NOTE: For those who are familiar with the official implementation,

  • --tag_strategy is not available but it is forced to keep_one.
  • --skip_correct is not available. Please remove identical pairs from your training data in advance.
  • --patience is not available since this implementation does not employ early stopping.
  • --special_token_fix is not available since this code automatically judge this one from --model_id.

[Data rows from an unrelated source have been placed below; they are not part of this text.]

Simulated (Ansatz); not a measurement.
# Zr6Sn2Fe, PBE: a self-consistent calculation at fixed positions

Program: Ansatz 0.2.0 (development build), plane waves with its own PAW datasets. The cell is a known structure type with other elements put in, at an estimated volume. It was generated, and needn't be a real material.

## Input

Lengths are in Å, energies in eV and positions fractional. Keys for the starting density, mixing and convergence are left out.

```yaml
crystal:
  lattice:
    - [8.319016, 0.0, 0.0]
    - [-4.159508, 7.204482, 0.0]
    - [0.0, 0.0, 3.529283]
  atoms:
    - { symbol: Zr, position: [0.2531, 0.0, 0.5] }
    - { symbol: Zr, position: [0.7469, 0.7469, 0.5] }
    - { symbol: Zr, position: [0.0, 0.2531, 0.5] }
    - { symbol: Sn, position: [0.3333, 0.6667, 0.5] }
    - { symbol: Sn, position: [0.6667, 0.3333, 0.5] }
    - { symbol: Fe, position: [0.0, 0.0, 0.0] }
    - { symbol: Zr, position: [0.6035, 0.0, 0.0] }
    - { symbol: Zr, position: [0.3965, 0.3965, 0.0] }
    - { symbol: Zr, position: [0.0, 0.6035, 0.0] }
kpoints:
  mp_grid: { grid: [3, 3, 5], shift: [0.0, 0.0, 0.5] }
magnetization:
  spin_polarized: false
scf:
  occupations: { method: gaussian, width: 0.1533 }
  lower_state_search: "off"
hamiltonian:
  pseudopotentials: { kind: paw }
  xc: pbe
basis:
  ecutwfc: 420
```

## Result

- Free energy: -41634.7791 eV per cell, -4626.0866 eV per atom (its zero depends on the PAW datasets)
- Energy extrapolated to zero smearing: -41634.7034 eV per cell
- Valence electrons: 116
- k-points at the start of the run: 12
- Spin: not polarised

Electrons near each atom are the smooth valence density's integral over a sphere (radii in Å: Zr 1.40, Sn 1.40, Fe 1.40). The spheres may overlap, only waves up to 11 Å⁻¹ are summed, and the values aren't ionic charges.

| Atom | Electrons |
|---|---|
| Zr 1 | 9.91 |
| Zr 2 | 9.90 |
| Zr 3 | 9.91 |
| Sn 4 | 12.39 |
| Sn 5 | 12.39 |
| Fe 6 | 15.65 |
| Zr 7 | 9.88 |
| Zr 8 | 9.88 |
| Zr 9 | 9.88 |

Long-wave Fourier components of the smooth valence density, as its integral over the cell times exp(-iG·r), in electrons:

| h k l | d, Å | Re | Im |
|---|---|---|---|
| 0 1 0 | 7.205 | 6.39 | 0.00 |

The best and last checkpoints are saved. The format is:

outputs/sample
├── best
│   ├── added_tokens.json
│   ├── config.json
│   ├── merges.txt
│   ├── pytorch_model.bin
│   ├── special_tokens_map.json
│   ├── tokenizer_config.json
│   ├── tokenizer.json
│   └── vocab.json
├── last
│   ├── ... (The same as best/)
└── log.json

Inference

The same usage of the Usage. You can specify best/ or last/ directory to --restore_dir.

CLI

python predict.py \
    --input <raw text file> \
    --restore_dir outputs/sample/best \
    --out <path to output file>
Other options of predict.py:
Option Default Note
--n_iteration 5 The number of iterations.
--batch_size 128 A Batch size.
--keep_confidence 0.0 A bias for the $KEEP label.
--min_error_prob 0.0 A sentence-level minimum error
probability threshold
--verb_file data/verb-form-vocab.txt Assume that you already have this file by Installing.
--visualize None Output visualization results to a specified file.

Or, to use as API,

from transformers import AutoTokenizer
from gector import GECToR

path = 'outputs/sample/best'
model = GECToR.from_pretrained(path)
tokenizer = AutoTokenizer.from_pretrained(path)

Visualize the predictions

You can use --visualize option to output a visualization of the predictions. It will be helpful for qualitative analyses.

For example,

echo 'A ten years old boy go school' > demo.txt
python predict.py \
--restore_dir gotutiyan/gector-roberta-base-5k \
--input demo.txt \
--visualize visualize.txt

visualize.txt will show:

=== Line 0 ===
== Iteration 0 ==
|$START |A     |ten       |years                         |old   |boy   |go                     |school |
|$KEEP  |$KEEP |$APPEND_- |$TRANSFORM_AGREEMENT_SINGULAR |$KEEP |$KEEP |$TRANSFORM_VERB_VB_VBZ |$KEEP  |
== Iteration 1 ==
|$START |A     |ten   |-     |year  |old   |boy   |goes       |school |
|$KEEP  |$KEEP |$KEEP |$KEEP |$KEEP |$KEEP |$KEEP |$APPEND_to |$KEEP  |
== Iteration 2 ==
|$START |A     |ten   |-     |year      |old   |boy   |goes  |to    |school |
|$KEEP  |$KEEP |$KEEP |$KEEP |$APPEND_- |$KEEP |$KEEP |$KEEP |$KEEP |$KEEP  |
A ten - year - old boy goes to school

Tweak parameters

To tweak two parameters in the inference, please use predict_tweak.py.
The following example tweaks both of parameters in {0, 0.1, 0.2 ... 0.9}. kc is a keep confidence and mep is a minimum error probability threshold.

python predict_tweak.py \
    --input <raw text file> \
    --restore_dir outputs/sample/best \
    --kc_min 0 \
    --kc_max 1 \
    --mep_min 0 \
    --mep_max 1 \
    --step 0.1

This script creates <--restore_dir>/outputs/tweak_outputs/ and saves each output in it.

models/sample/best/outputs/tweak_outputs/
├── kc0.0_mep0.0.txt
├── kc0.0_mep0.1.txt
├── kc0.0_mep0.2.txt
...

After that, you can determine the best parameters by doing the following:

RESTORE_DIR=${1}
for kc in `seq 0 0.1 0.9` ; do
for mep in `seq 0 0.1 0.9` ; do
# Refer to $RESTORE_DIR/outputs/tweak_output/kc${kc}_mep${mep}.txt in the evaluation scripts
done
done

Ensemble

  • This implementation does not support probabilistic ensemble inference. Please use majority voting ensemble [Tarnavskyi+ 2022] instead.
wget https://github.com/MaksTarnavskyi/gector-large/raw/master/ensemble.py
python ensemble.py \
    --source_file <source> \
    --target_files <hyp1> <hyp2> ... \
    --output_file <out>